With the Federal Reserve continuing to raise interest rates, most recently earlier this month, new data shows that mortgage rates have surged once again.
According to the financial company Bankrate, the average interest rate on a 30-year mortgage rose to 6.66% this week, up from 6.58% last week.
While the average for 30-year fixed-rate mortgages has been around 6.33% over the last 52 weeks, just a year ago, the rate was at 5.45%.
Mortgage rates have soared as the Fed continues its fight to control inflation through its 10 consecutive decisions to raise key interest rates. However, Bankrate noted that while the moves from the central bank are influential, it doesn’t directly set fixed mortgage rates.
“Mortgage rates don’t take direct cues from the Fed and will instead respond to the outlook for the economy and inflation. A slowing economy and an easing of inflation pressures are the prerequisites for lower mortgage rates,” Greg McBride, Bankrate’s Chief Financial Analyst, said.
The Labor Department has reported that inflation is back to where it was in 2021, as it cooled to 4.9% in April.
Even still, mortgage rates have remained high and continue to have an impact on people’s ability to afford homes.
The U.S. Department of Housing and Urban Development reports that the national median family income for 2022 was $90,000, with the median price of an existing home being $375,700 in March of this year.

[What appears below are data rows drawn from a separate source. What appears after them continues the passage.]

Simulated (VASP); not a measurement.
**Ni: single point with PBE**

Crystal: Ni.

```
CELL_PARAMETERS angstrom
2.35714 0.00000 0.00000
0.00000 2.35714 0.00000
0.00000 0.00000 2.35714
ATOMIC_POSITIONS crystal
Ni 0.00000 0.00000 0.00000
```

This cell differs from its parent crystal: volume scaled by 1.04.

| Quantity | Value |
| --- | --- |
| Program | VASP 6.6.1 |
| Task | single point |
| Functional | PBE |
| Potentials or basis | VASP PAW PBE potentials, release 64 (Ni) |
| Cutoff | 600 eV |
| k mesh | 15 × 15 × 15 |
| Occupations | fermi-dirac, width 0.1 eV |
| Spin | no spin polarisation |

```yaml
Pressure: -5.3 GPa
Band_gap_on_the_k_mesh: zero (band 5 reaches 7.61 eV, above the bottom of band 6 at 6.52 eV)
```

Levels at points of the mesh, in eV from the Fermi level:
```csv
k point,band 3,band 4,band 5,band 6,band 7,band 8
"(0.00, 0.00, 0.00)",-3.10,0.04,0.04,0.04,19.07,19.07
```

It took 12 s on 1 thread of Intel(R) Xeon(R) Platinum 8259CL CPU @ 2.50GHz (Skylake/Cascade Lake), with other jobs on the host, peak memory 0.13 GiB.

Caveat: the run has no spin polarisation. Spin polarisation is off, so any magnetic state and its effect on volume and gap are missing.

Bankrate shared that with a 20% down payment and current mortgage rates, the monthly payment on a home at the median market price would be nearly 26% of an average family’s monthly income.
While prices and average income have varied, Bankrate notes that last year at this time, the average home payment only required 19% of a family’s monthly income.
Even though mortgage rates are below their November 2022 peak of over 7%, they are nowhere near where they were in 2021, when the average rate was less than 3%.